Marginal costing definition:

According to ICMA London “marginal cost is the amount for any given volume of output by which aggregate costs are changed if the volume of output is increased or decreased by one unit”. Marginal costing is the technique of applying the concept of marginal cost in decision making process. Marginal costing is a technique that distinguishes between fixed and variable costs. The “marginal” cost of a product is its variable cost.

Applications of marginal costing: marginal costing is a very useful tool for management because of its following applications and merits:

A. Cost control:

Marginal costing divides the total cost into fixed and variable cost. Fixed cost can be controlled by the top management and that to a limited extent. Variable costs can be controlled by the lower level of management. Marginal cost by concentrating all efforts on the variable costs can control and thus provides a tool to the management for control of total cost.
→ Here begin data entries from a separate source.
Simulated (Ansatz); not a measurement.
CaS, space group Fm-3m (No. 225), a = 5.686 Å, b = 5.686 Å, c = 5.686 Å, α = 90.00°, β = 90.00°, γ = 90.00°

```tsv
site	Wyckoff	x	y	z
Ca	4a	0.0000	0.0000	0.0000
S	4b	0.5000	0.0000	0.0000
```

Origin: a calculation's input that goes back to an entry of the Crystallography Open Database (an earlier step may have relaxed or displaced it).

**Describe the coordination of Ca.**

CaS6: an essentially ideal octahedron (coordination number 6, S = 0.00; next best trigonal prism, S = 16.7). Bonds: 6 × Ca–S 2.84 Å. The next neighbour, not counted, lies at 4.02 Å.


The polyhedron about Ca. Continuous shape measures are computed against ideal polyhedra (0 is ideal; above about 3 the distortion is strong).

In marginal costing fixed costs are not eliminated at all. These are shown separately as a deduction from the contribution instead of merging with cost of sales and inventories. This helps the management to have a control on fixed costs.

B. Profit planning:

Marginal costing helps the profit planning, i.e., planning for future operations in such a way as to maximize the profits to maintain a specified level of profit. Absorption costing fails to bring out the correct effect of change in sale price, variable cost are product mix on the profits of the concern but that is possible with the help of marginal costing.

Profits are increased or decreased as a consequence of fluctuations in selling prices, variable costs and sales quantities in case there is fixed capacity to produce and sell.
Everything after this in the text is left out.